I’m trying to develop a thought, and I suspect it’s already been worked out and articulated somewhere, but it sure isn’t present in the business world. It’s related to a point a friend made to me recently, that much of anthropology (and of qualitative research in general) is over-focused on language and ignores much of the pre-/non-linguistic concrete reality that constitutes our private and cultural lives.

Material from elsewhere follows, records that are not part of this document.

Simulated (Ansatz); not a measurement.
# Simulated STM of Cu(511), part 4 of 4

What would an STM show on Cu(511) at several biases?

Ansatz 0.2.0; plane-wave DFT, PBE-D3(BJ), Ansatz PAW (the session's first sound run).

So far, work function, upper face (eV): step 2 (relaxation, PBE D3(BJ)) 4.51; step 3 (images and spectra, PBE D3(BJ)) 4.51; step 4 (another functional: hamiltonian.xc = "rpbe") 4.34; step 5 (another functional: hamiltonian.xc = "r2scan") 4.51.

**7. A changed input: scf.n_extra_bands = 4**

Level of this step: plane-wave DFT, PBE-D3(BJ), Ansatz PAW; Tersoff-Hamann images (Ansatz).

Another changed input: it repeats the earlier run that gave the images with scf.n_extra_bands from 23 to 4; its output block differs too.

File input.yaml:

As designers, language is a big part of what we work with, but as most people will admit, the best designs are great because they relieve us of the necessity to think in language. We just use our tacit know-how and accomplish what we wanted, without ever verbalizing the means or the ends. Designs that require users to stop and verbalize everything as they go are inadequate to varying degrees, based, I think, on the temperament of the user. I am convinced some people live their lives in verbal self-dialogue on most matters, oscillating between verbal thought and execution of what is thought, where others lose themselves in tacit activity, and every requirement to think verbally is an unwelcome interruption. This has serious UI design implications, because the former wants things spelled out explicitly, where the latter is feeling for intuitive cues largely invisible to many users.
I’m the second kind of temperament, and it really is why I don’t like to look at clocks, lists or timesheets, because it destroys the continuity of my activity. Even when I’m working in words, the words are not explicit questions and answers, but more like blocks I’m mutely playing with. I think this is a Wittgenstinean thought: I’m developing a tacit know-how in the use of language to do some particular thing that I can’t yet verbalize, not entirely unlike building a house using a command language.
I think language is a very flexible instrument, and based on how well developed it is, it is able to justly articulate much of what goes on in the tacit practical world, and once it is able to do this, it becomes instrumental, capable of being used in planning and executing. My real question is this: how valuable an investment is the development of language in design projects? What are the possible tradeoffs?
- We can inadequately describe the worldviews of our designands (sorry, experimenting with a coinage), and save time, and money at the expense of articulate understanding and design quality.
- We can adequately describe the worldviews of our designands, and gain articulate understanding and design quality at the expense of time and money.
- We can dispense with description of worldviews of our designands, and gain design quality for less time and less money, at the expense of articulate understanding.
Here’s a thought: when we write an ethnography, what we are really doing is designing language and models to help some particular audience cultivate some particular relationship with people of some culture. This sounds functionalist, but I think it sort of protects us from mere functionalism in the way that phenomenology protects metaphysics precisely by setting it outside the domain of its inquiry. This approach protects the dignity of informants by throwing out every pretense of comprehending them as people, and instead comprehending what is relevant to relating to them.